In her book Images of Children in American Film (1986), Kathy Merlock Jackson argues that the popular depiction of children in early American cinema revolved around their rescue from danger, as in The Life of an American Fireman (1903) and The Adventures of Dolly (1908). Showing the innocence and vulnerability of children was appealing to adults and to censors, who became increasingly concerned with positive portraits of proper behavior. Audiences of that time would likely have not welcomed any tales of juvenile delinquency or adolescent sexual curiosities, which were taboo topics.

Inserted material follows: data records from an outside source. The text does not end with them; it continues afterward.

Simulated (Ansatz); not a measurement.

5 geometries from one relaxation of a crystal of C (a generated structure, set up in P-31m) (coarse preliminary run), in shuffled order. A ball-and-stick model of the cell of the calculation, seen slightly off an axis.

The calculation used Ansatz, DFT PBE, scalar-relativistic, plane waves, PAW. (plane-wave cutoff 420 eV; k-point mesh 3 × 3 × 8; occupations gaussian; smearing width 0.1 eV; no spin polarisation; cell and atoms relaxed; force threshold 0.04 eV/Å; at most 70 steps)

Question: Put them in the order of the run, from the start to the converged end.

So when Hollywood first made films about youth, they tended to focus on pre-teen children. Thomas Aylesworth makes this point in Hollywood Kids (1987) by exploring the career of Mary Pickford, who was sixteen when she went to work for Biograph studios in 1909, but gained her greatest fame in her twenties by playing young girls, such as the title characters in Poor Little Rich Girl (1917) and Pollyanna (1920). The most popular young performers until the later 1930s were all younger than 10 years old: the impressive Jackie Coogan in Chaplin’s The Kid (1921), the endearing Our Gang tots (who started a run of many short films in 1922), and of course the brightest child star ever, Shirley Temple. Yet while child characters may have been safer for studios, the movies did begin to portray some aspects of teenage life by the 1910s and 1920s, as in the film Seventeen (1916).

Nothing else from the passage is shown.